“I believe that for a moment I thought the explosion might set fire to the atmosphere and thus finish the Earth, even though I knew that this was not possible.”
These words of Manhattan Project physicist Emilio Segre, quoted by Richard Rhodes in his book The Making of the Atomic Bomb, refer to the Trinity blast on July 16, 1945, at Alamogordo, N.M., the first atomic explosion in history and, so it appears, a turning point for all life on this planet.
The atmosphere didn’t catch fire at 5:30 that morning, but Segre’s words remain relevant, sort of like radioactive fallout. They encapsulate what may be history’s ultimate moment of human arrogance: the belief in a sense of separateness from and superiority to nature so thorough that we have, with our monstrous intelligence, the ability and therefore the right to play Bad God and make the whole planet go poof.

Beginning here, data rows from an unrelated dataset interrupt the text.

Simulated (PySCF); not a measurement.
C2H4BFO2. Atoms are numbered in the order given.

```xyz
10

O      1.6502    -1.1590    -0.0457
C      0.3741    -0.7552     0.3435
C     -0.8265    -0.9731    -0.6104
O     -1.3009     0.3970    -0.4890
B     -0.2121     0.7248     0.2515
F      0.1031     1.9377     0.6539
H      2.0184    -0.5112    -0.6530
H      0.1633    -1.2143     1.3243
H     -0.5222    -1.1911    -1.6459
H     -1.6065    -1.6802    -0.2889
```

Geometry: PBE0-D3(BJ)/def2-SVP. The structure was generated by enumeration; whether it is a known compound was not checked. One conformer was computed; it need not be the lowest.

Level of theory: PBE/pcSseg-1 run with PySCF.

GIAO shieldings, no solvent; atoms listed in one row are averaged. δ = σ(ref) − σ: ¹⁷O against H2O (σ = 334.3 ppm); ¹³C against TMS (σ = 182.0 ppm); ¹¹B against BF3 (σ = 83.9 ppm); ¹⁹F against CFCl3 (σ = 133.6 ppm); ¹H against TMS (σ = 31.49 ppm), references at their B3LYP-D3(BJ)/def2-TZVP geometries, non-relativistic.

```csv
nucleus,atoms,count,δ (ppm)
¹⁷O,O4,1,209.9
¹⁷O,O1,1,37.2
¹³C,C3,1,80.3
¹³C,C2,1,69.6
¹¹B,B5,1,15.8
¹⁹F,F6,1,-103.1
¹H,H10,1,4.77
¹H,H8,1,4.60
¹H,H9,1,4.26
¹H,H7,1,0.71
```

Turns out the Trinity test set into motion something even more profound than the nuclear era. The bomb didn’t just “defeat” Japan and define the Cold War, with its suicidal nuclear arms race. It is also, at least symbolically, marks the beginning of what has come to be known as the Anthropocene: an era of profound climate and “Earth system” destabilization caused by human activity and therefore, like it or not, establishing humans as co-equal participants in activity of the natural world.
There’s more to this “co-equal” status than nuclear weapons, of course. They may be the tip of our arrogance, but we’ve been exploiting and rearranging the planet for nearly 12,000 years, since the beginning of the era we are now leaving, the Holocene, an era of climate stability in which human civilization and all written history emerged. From the development of agriculture to the industrial revolution – the plundering of the Earth for oil and coal, the spewing of infinitesimal plastic nurdles across the planet, the creation of continent-sized trash mounds afloat in the oceans, the replacement of biodiversity with monoculture, the poisoning of the air and water and, yes, nuclear testing and the spread of radioactive fallout – humanity, or at least a small portion of it, has exercised an intelligence with a serious moral void.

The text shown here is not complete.